Work with semi-structured data
Semi-structured data is any data that does not follow a strict tabular schema and often includes fields that are not standard SQL data types. This data typically has a nested structure and supports complex types such as arrays, maps, and structs.
Common formats of semi-structured data include:
- JSON— A widely used format for semi-structured data. For information on loading JSON data with Firebolt, see Load semi-structured JSON data.
- Parquet and ORC— Serialization formats that support nested structures and complex data types. For information on loading Parquet data with Firebolt, see Load semi-structured Parquet data.

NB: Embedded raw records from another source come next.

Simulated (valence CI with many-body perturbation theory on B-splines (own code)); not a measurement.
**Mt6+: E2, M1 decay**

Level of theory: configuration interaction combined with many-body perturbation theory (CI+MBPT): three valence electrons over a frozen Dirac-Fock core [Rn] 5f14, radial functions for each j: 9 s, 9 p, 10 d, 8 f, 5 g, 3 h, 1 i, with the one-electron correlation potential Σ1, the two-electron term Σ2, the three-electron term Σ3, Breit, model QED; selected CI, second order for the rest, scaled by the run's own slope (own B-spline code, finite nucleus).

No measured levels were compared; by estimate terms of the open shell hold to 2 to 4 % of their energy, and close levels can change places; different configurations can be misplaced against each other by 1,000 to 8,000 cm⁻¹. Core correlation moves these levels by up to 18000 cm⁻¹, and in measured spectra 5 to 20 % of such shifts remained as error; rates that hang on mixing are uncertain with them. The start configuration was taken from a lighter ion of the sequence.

Firebolt’s approach to semi-structured data
Firebolt transforms semi-structured data using arrays and structs, enabling efficient querying. These data types allow for flexible modeling of nested and hierarchical data.
Arrays
Firebolt supports arrays with unpredictable lengths in the source data. These arrays can have arbitrary nesting levels, provided the nesting level is consistent within a column and known during table creation. For more details, see Work with arrays.
Structs
The STRUCT
data type allows you to group multiple attributes of varying data types into a single logical unit. This is especially useful for modeling nested or hierarchical data. For more information, see STRUCT data type.
Maps
Maps, also known as dictionaries, are not supported natively by Firebolt at the moment. However, there are different approaches to represent them in Firebolt using arrays and structs.
-
A map can be represented using two coordinated arrays—one for keys and one for values. This approach is particularly useful for JSON-like data where objects have varying keys.
-
Alternatively, a map can be represented using an array of
STRUCT(key T, value U)
data type whereT
is the data type of the keys andU
is the data type of the values. Instead of manipulating two arrays and coordinating indexes, let Firebolt do it for you and enjoy the simpler query syntax.